CAIRO (Reuters) – Demonstrators furious that Hosni Mubarak’s last prime minister made it into the run-off for Egypt’s presidential election set ablaze his campaign headquarters yesterday, witnesses said, underscoring the divisive outcome of the country’s historic vote.
Former air force commander Ahmed Shafiq, who has described Mubarak as a role model, will face the Muslim Brotherhood’s Mohamed Mursi in the run-off. It is a contest between the two most polarizing and controversial figures in the race.
A group of protesters broke into and vandalised Shafiq’s office in the residential district of Dokki before setting it ablaze, the state news agency reported. An official in the fire service confirmed the blaze had been extinguished without causing any casualties.
Several thousand protesters took to the streets across Egypt to demonstrate against the result of the election’s first round, which was officially announced yesterday.
Trouble flared in Cairo’s Tahrir Square when activists said unknown assailants attacked one such protest. Rocks flew in scenes reminiscent of other spasms of violence during a messy transition from military rule that is due to end when the military hands power to the new president on July 1.
Local media reported the protest had been attacked by unknown “thugs”, though the account could not be independently confirmed.
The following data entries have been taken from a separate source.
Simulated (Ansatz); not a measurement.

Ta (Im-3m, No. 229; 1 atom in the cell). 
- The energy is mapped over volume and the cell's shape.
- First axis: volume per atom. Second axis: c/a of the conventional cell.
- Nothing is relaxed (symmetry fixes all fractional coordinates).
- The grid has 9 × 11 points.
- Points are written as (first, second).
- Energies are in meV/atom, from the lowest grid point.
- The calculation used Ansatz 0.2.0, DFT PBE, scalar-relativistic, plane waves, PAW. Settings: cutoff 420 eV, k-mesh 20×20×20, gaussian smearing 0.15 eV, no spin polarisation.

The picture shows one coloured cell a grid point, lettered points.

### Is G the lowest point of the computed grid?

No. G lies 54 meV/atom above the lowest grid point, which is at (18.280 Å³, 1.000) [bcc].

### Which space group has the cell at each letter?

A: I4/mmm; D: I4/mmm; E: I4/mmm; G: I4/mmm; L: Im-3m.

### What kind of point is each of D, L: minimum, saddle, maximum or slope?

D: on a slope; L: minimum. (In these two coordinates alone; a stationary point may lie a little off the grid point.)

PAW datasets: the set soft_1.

Many analysts had predicted that a Shafiq-Mursi run-off could trigger trouble. The vote marks a ballot box struggle between a symbol of the military-based autocracy of the last six decades and one of the Islamist movements it had oppressed.
The result is deeply disappointing to the activist movement that took to the streets on Jan. 25, 2011, triggering the mass uprising that toppled Mubarak. They had seen other candidates as more representative of their hopes for change.